Surrounded by the laughter of little ones running through a sprinkler, and the drops of sunlight making rainbows in the mist, is the aroma of barbecue. Glowing charcoal embers under a metal rack can form the apex to a perfect summer day. Burgers, hotdogs, corn, and kabobs can tie together a gathering and sear the juicy happiness into the day. Whether in the backyard or at a summer festival, the grill has become the hallmark of the season.

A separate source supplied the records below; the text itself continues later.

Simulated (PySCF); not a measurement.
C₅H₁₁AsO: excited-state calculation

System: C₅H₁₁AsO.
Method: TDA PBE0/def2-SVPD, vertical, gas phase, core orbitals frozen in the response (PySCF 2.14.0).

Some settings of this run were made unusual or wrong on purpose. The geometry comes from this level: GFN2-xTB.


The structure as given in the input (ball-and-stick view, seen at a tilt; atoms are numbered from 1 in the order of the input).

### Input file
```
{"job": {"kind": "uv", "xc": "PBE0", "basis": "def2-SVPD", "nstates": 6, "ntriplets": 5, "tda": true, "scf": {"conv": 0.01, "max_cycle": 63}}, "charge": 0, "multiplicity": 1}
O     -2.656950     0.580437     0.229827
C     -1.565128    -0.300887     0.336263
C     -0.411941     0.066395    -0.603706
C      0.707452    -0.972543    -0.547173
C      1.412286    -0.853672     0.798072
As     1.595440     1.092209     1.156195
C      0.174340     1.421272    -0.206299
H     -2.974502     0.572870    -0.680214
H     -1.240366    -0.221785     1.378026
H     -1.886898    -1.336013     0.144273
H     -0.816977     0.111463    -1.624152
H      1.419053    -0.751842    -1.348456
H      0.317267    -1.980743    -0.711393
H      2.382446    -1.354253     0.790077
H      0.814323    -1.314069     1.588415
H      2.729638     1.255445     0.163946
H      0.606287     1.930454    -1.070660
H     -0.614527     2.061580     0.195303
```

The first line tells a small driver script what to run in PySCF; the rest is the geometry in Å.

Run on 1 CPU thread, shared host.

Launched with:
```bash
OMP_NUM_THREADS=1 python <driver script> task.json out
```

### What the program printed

Barbecue aficionado Robert Dempsey, president of Fay’s Pork Chop Bar-B-Que, knows a thing or two about grilling. Fay’s has been a family business for 53 years and takes it pretty seriously, producing 50, 100, 500 or 1,000 meals at a given event. Catering to charity fundraisers and the regulars at suburban festivals and fairs for decades, Fay’s is a committed charcoal enthusiast, the choice for the company’s famous pork chops since the business began.
“We have been grilling over charcoal for 53 years. I would not consider gas - except for hamburgers or hot dogs. The flavor is just not the same.”
The difference is in the smoke produced by the charcoal and the length of time foods spend on the grill. Foods like hamburgers, hot dogs and chicken don’t spend as much time as steaks, pork chops and potatoes. As a result, people are hard pressed to decipher a flavor difference in hot dogs (for example) cooked on either a charcoal or gas grill. Foods that cook longer are granted the opportunity to absorb the smoke and really deliver a distinct flavor punch. It’s possible to get some smoke with a gas grill by utilizing soaked woodchips, but some people argue that the smoke production is negligible. Regardless of the actual flavor difference between cooking on certain grills, many people simply prefer charcoal because its rustic roots help it feel more authentic.
Another common dilemma at the grill – to sauce, or not to sauce? Dempsey says he prefers a spice rub, and indeed the Fay’s flavor has become almost legendary across Illinois.
“We grill primarily pork chops and quarters of chicken - using only a powdered spice rub which we apply in batches of 35 in a tumbling drum to ‘massage’ it in. It then sits until we need it.”
If you, like most folks, don’t have the tumbling drum out on the patio, don’t despair. The average griller can get similar results by placing the meat on a cookie sheet, sprinkling on the spice, and then rubbing it in gently on both sides.
“Let it sit while you build the fire and get the grill hot – 15 to 20 minutes,” he says. “The salt in the spice will pull some moisture from the meat and now appear as a juicy paste on the surface. Place the meat on the grill at medium heat. Warm each side twice for 30 seconds to move the flavor into the meat. Now you are ready to grill.
Dempsey recommends turning the meat every 3 to 5 minutes so keep the whole piece moist and delicious.
“If grill is too hot, or meat is not turned soon enough, the meat will dry out and be hard to eat,” he advises.
Dempsey weighed in on grilling vegetables, “The only vegies we grill are as kabobs. I drill a small hole in carrots and potatoes if they keep splitting.”
Now that your main course is cooking, it’s time to get started on the sides, and nothing meets with meat like kabobs. A fun way to cook many bite-sized pieces of vegetables all at once, a kabob allows you to skewer nearly anything you want: pineapple, onion, bell peppers, tomatoes, mushrooms and squash are some examples. They can be marinated and grilled just like meats.
Off the kabob, potatoes and green beans can be wrapped in tin foil packets with butter and herbs and set on the grill beside the meat. The seasonings will saturate the veggies and it will be a delicious side to more traditional grilled foods,” he says.